Patrick Mikhail Gallery, Montreal
March 20 to April 28, 2015
By Adam Barbu
In recent years, Ottawa-based artist Andrew Wright has produced numerous bodies of work that propose new readings on the ontology of the image. In particular, Wright’s exhibition at Patrick Mikhail’s new Montreal gallery space, titled Untitled Photographic Pictures, presents a series of large-scale photographic works and two mixed-media sculptural works that underscore the artist’s continued effort to use classical motifs and methods as a means to access broader questions concerning the medium of photography itself.

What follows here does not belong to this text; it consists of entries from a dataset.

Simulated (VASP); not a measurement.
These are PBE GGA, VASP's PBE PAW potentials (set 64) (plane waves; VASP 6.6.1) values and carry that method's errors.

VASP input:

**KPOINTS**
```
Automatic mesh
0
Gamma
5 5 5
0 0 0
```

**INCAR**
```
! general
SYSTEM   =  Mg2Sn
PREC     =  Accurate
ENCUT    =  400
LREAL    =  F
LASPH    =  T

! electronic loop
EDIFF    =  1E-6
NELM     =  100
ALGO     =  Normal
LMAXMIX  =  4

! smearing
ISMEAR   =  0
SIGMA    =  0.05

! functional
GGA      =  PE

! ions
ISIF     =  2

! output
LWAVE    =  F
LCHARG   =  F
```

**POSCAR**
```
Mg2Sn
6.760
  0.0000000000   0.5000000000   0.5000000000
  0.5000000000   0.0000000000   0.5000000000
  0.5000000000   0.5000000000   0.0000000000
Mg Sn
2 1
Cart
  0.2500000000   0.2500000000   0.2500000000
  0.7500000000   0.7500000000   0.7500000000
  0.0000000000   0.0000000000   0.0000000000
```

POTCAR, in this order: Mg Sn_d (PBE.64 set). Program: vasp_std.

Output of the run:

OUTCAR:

In this series of photographs, Wright opens up a rich interpretive space by taking the motif of the empty landscape and making it strange. Each photograph is a direct-from-camera snapshot taken through the window of a moving train. As he passes by the landscape, Wright makes a deliberate jerking motion with the camera that causes the otherwise clear, focused image to be interrupted. This destabilizing movement leaves the viewer continually distanced from the “original” landscape. Within the confines of the gallery space, these visual disturbances, or “knots,” are immediately apparent to the viewer; yet, the images, captured in a moment between documentation and abstraction, are not clearly revealed. At first glance – without consulting the exhibition text, for example – one might assume that the artist has digitally edited these images to arrive at an ideal formal state. However, the critical viewer will not read these photographs simply as either completely “untouched” or “altered,” but will consider the ways in which the photographic impulse itself is always already held in a tension between composition and incident. The queerness of Wright’s arrival of the image is related to his broader interest in shifting the conversation away from representation or iconographic content and toward process itself.
Wright demonstrates a kind of romantic staging of the photograph that blends realism and artifice. Furthermore, a certain kind of playfulness motivates his decision to raise the seemingly commonplace disposable snapshot to the scale of a history painting. On the one hand, this gesture seems to be a comment on our cultural understanding of what constitutes a valuable image; on the other, the scale and pristine formalism of these works can be seen as a point from which to call attention to the objecthood of both the photograph and the camera. Of course, these photographs “look” toward the landscape, but when we consider the performative act of taking the snapshot, they speak to a far more rudimentary and fundamental set of questions about the medium itself. Here, Wright’s series evokes neither an outright minimalist nor an expressionistic practice, but a kind of intimate, self-reflexive conceptualism.
Elsewhere in the gallery space, Wright presents two separate mixed-media sculptural works that focus on the materiality of the camera itself. With Disused Twin Brownie Hawkeye Cameras, for example, Wright has cast two outdated Kodak Brownie cameras in silver and stacked them in a custom plinth. At first glance, this work seems to comment on the idea of the readymade by taking an obsolete and inexpensive piece of technology and turning it into a valuable commodity object. But taken further, we must also consider that in this silver casting, the camera and the lens are completely obstructed and shut off from the world, no longer an object to view from, becoming instead an object to be viewed. Looking more closely at the work, we also find that the cubic structure that houses the object is in fact a closed circuit of mirrors, reflecting inward and producing an infinite series of repetitions of the image of the silver camera. With the sculpture trapped within this impenetrable hall of mirrors, Wright stages a subtle role reversal of the camera, as it becomes a closed circuit of information – a sort of double negative of visuality.
Untitled Photographic Pictures thoughtfully articulates a sense of care for the image that cuts across Wright’s œuvre. To reflect back on and emphasize the title of the exhibition, Wright is not simply taking photographs as a detached spectator, but – an important distinction – creating pictures by intentionally blending old and new photographic technologies and processes. In this interstitial space between realism and artifice, and between the commonplace and the formal, Untitled Photographic Pictures seems to suggest a slowing down of our now-regularized hyper-exchange and -consumption of images through various Internet technologies. What begins as a search for meaning within the photographic image itself is at the same time a question about what sharpened sensitivity or awareness will carry over to the viewer as she or he leaves the gallery space.
Adam Barbu is an independent writer and curator currently living in Ottawa. He has organized contemporary art exhibitions nationally and internationally that explore themes of cultural memory, the politics of spectatorship, and alternative modes of public engagement. His current critical research focuses on queer theory, “post-AIDS” discourses, and early minimalist art.